The like-kind exchange is one of the most tax-favored transactions, but many technical requirements must be met for the exchange to work. Sellers are confronted with an array of risks that can lead to a failed exchange transaction, but they achieve the favorable tax benefits of a like-kind exchange if they have good advisors and follow the rules.

​Real estate professionals are likely familiar with the basic rules of like-kind exchanges, in which sellers of real property may defer the gain on the sale of real estate if they reinvest the sale proceeds in other like-kind real property (a similar property that can be exchanged without incurring any tax liability). The idea that a seller can defer potential gain from the sale of real estate by reinvesting into other real estate sounds like a great idea, at least at first. Later, when mistakes occur, what seemed like an easy real estate swap becomes a nightmare. A failed exchange places the seller in a double bind. The seller has reinvested all of the sale proceeds from a sale into other property, but he still owes tax on gains from the sale.

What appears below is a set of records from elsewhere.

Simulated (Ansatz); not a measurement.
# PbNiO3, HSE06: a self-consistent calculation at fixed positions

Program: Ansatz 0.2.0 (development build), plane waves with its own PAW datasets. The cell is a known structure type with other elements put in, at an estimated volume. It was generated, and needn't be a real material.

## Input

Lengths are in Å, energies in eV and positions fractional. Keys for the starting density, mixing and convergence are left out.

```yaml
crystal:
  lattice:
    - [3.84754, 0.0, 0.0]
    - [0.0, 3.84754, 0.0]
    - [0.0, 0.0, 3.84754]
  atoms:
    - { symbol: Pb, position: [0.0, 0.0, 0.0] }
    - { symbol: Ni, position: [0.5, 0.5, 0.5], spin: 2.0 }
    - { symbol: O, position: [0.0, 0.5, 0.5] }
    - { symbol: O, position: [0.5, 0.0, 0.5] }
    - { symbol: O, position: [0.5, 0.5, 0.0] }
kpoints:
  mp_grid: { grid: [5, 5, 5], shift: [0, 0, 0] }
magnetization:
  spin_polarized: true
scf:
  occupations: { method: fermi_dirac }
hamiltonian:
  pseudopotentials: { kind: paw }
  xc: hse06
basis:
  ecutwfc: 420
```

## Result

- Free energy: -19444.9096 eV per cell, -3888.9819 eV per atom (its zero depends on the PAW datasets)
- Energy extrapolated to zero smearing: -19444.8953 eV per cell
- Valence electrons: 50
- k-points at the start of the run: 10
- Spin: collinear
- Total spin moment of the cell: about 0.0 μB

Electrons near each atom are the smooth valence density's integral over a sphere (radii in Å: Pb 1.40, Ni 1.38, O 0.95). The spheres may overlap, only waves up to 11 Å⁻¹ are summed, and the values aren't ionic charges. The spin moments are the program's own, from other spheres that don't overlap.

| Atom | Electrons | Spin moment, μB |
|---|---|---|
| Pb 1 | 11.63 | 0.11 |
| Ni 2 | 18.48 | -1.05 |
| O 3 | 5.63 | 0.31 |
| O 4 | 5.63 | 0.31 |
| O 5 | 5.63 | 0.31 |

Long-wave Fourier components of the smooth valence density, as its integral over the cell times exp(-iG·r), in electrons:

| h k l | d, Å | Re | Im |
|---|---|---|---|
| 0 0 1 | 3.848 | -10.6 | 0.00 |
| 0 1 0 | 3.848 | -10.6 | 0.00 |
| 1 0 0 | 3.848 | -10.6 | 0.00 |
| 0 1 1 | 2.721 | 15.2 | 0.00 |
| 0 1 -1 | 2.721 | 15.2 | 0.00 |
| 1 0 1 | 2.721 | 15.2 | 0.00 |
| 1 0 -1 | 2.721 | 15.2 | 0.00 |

An exchange of property can be simultaneous, but the seller typically hires an intermediary (called a "qualified intermediary") who acts as a middleman to facilitate the real estate swap. The process usually goes like this. The seller sells a piece of property. The qualified intermediary receives and holds the sale proceeds while the seller locates a replacement, like-kind, real property. Once a replacement property is found, the seller instructs the qualified intermediary to purchase it. Essentially, the purpose of the qualified intermediary is to avoid the seller having receipt of the sale proceeds. If the seller receives the sales proceeds of the first property, she loses the benefits of a like-kind exchange.

Under a like-kind exchange, the seller must identify replacement property within 45 days after the sale of the first property (known as the identification period) and acquire the replacement property within 180 days after the sale (known as the replacement period), or sooner if the tax return is due.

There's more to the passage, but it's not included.